Niels Bohr Institute > Who, What, When > > Niels Bohr's career > The Bohr atom
1912-01-01
The Bohr atom
Upon completing his doctorate in physics at the University of Copenhagen in 1911, Bohr obtained a grant from the Carlsberg Foundation to study abroad. He went first to Cambridge to study with J.J. Thomson, known as the discoverer of the electron, the theory of which had been the topic of Bohr's doctoral thesis.
After half a year he was invited by Ernest Rutherford in Manchester to continue his studies there. Only a year before, Rutherford and his collaborators had established that the atom consisted of a positively charged central nucleus carrying practically the entire mass, with negatively charged electrons circling around it at relatively large distances.
This would become the basis for Bohr's breakthrough as a physicist, as he realised that such a system would be unstable according to classical physics and that a radical solution was required.
He employed the quantum of action, introduced by Max Planck in 1900, postulating in complete contradiction to classical physics that the electrons could circle only in a limited number of discrete orbits, releasing or absorbing electromagnetic radiation when jumping from one orbit to the other.

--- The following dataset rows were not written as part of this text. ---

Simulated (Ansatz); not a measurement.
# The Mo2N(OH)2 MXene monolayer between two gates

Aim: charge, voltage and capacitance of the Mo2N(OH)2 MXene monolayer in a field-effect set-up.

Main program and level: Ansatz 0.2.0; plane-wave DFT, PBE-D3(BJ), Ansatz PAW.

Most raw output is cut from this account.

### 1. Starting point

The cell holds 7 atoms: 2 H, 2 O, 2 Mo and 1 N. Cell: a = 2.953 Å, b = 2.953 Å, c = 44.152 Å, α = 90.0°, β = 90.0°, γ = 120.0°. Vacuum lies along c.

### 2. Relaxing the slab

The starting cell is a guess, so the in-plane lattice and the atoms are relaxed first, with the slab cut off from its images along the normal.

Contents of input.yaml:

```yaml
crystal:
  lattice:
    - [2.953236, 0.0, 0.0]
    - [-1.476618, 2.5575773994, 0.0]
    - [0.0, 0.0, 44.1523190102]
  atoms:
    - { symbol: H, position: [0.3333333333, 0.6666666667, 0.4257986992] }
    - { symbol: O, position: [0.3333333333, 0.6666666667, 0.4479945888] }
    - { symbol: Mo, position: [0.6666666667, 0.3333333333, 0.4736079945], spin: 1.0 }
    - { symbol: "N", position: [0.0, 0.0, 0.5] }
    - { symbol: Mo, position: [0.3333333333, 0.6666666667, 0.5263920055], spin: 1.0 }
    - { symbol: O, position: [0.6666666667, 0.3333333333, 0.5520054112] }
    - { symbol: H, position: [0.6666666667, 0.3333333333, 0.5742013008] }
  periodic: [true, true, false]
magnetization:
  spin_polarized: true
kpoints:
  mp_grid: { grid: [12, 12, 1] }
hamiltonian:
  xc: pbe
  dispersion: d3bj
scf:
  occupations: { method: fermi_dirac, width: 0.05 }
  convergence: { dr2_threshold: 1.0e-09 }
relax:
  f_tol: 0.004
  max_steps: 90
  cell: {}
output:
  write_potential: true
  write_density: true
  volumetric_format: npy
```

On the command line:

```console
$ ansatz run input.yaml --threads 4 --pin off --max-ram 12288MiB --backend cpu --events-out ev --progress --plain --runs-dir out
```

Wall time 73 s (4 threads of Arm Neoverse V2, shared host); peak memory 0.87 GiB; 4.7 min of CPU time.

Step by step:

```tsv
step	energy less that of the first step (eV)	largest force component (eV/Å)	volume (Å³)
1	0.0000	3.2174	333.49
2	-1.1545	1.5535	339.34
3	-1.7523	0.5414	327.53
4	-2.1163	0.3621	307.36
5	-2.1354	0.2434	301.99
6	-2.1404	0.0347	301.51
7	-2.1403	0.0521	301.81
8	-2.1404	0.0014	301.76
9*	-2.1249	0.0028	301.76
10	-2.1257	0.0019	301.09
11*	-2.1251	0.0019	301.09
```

Back in Copenhagen, Bohr was alerted by his colleague H.M. Hansen to the Balmer formula of experimental spectroscopy, an empirically derived formula which described, but did not explain, the spectrum of the hydrogen atom. It turned out that Bohr's theory predicted exactly this formula.
His famous ‘trilogy' of papers presenting his theory followed in 1913. In the course of the next decade, Bohr's theory was improved and modified by Bohr and others. Predicting a great number of experimental findings, it was gradually accepted in the physics community.